ALFRED Laureta was born on May 21, 1924 in Ewa Plantation’s Banana Camp in Hawaii, just two years after his parents immigrated to the Islands from the Philippines in 1922. While he was still young, Alfred’s parents divorced and he joined his father on Maui, in Makawao’s Libby camp. He studied at the Makawao Elementary School, a three mile walk from Libby camp.

Laureta attended Lahainaluna High School where he played softball and ran track, excelled in oratory and debate. He was freshman class president and, in his senior year, became student body president.

Following his graduation from Lahainaluna, Laureta studied at the University of Hawaii. After graduation, he went on to complete his fifth year teaching credential. While teaching at the University, Laureta was approached by a Fr. Osmundo Calip. "Fr. Calip urged me to go to law school,"Laureta remembered. "He stressed the need for Filipinos in the profession." Laureta was interested, but admitted he knew nothing about law schools and had no money. Fr.Calip promptly found him a law school --New York’s Catholic Fordham University --and a scholarship from the Hawaii Memorial Foundation. Thus, Laureta went on to study law on the East Coast.

Upon graduation, he returned to Hawaii. "When I got back to Hawaii in 1953, I went around to all of Hawaii’s larger law firms looking for work. None of them would hire me," he said.

A university classmate took Laureta to meet two young Japanese American attorneys, Bert Kobayashi and Russell Kono. They agreed to take him on a $100 per month with no responsibilities so that he could study for the bar exam. When Laureta passed the bar on Jan 1954, he joined his two benefactors and another newly minted lawyer named George Ariyoshi to form Kobayashi, Kono, Laureta and Ariyoshi.

"Our offices were at the corner of King and Bethel streets in downtown Honolulu," says Laureta. "My clients were mostly Filipinos, and they often couldn’t pay their bills. So I took payment in vegetables and poultry, bedspreads and bed sheets."

In 1954, Hawaii’s Democrats won control of the Territorial Legislature for the first time in history. Laureta did his part by working in the campaign of law partner Russell Kono for the Territorial House of Representatives. With the Democrats’ victory, Laureta got an appointment as House Attorney for the 1955 session.

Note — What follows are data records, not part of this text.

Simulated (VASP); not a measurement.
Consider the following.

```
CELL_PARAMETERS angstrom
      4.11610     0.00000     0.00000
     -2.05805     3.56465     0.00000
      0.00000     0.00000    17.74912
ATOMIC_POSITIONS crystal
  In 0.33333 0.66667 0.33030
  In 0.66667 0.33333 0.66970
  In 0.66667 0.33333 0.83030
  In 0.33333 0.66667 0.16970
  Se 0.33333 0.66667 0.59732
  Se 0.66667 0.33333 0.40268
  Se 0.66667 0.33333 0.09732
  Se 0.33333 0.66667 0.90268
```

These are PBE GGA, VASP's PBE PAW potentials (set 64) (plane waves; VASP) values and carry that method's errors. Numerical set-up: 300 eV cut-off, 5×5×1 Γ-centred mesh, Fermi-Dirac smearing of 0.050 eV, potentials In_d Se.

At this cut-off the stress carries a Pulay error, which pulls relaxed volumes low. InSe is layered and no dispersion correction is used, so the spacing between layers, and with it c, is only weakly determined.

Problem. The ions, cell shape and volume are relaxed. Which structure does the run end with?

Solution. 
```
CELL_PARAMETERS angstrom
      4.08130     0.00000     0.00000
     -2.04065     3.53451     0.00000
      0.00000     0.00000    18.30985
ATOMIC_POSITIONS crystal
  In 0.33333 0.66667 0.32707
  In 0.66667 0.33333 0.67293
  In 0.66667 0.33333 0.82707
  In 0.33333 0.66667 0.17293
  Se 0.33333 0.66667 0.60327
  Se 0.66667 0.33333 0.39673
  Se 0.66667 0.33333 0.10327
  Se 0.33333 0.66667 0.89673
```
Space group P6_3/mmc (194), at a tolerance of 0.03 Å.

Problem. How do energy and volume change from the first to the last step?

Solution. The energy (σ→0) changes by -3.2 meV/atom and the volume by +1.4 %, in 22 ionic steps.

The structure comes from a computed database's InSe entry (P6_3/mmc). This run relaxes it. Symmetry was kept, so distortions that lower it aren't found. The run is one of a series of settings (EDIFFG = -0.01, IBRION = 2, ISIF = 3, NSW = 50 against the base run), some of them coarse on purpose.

Alfred Laureta’s political career took a new direction as a result of the 1959 election. Soon after the returns were in, newly elected US Congressman Dan Inouye called to offer him a job as his administrative assistant in Washington.

Before thanksgiving in 1962, Laureta received a call from Hawaii Governor-elect John Burns, offering him a position in his administration. In Jan 1963, Governor Burns appointed Laureta as Director of the Department of Labor and Industrial Relations, the first Filipino American to hold a Cabinet State Position. It was a good political move for Burns since by the early 1960s the membership of the state’s dominant blue collar union, the ILWU, was overwhelmingly Filipino, as were workers in the burgeoning tourist industry.

In 1967 Gov Burns appointed Laureta judge of Hawaii’s State Circuit Court One.

In 1977, Alfred Laureta’s judicial career took another turn as his ten-year term on the State Circuit Court was coming to an end. The United States District Court for the Northern Mariana Islands was established by the Act of Congress in 1977 and became operational in January, 1978. The court sits on the island of Saipan, Commonwealth of the Northern Mariana Islands. Judges of the United States District Court for the Northern Mariana Islands are appointed by the President of the United States, with the advice and consent of the United States Senate, to ten-year terms or until a successor is chosen and qualified.

US Senator Dan Inouye called Laureta and asked if he would be interested in the position. Laureta said he would, and in May 1978 he was appointed the first District Judge to the Northern Marianas federal bench located on Saipan. He served there until his retirement a decade later.

But true to Laureta’s commitment to serve the community, he did not stop working even after his retirement. Until April 2008, he was on the Board of Directors on the Kauai Island Utility Cooperative (KIUC).

Laurete is married to Evelyn Reantillo and they have four children.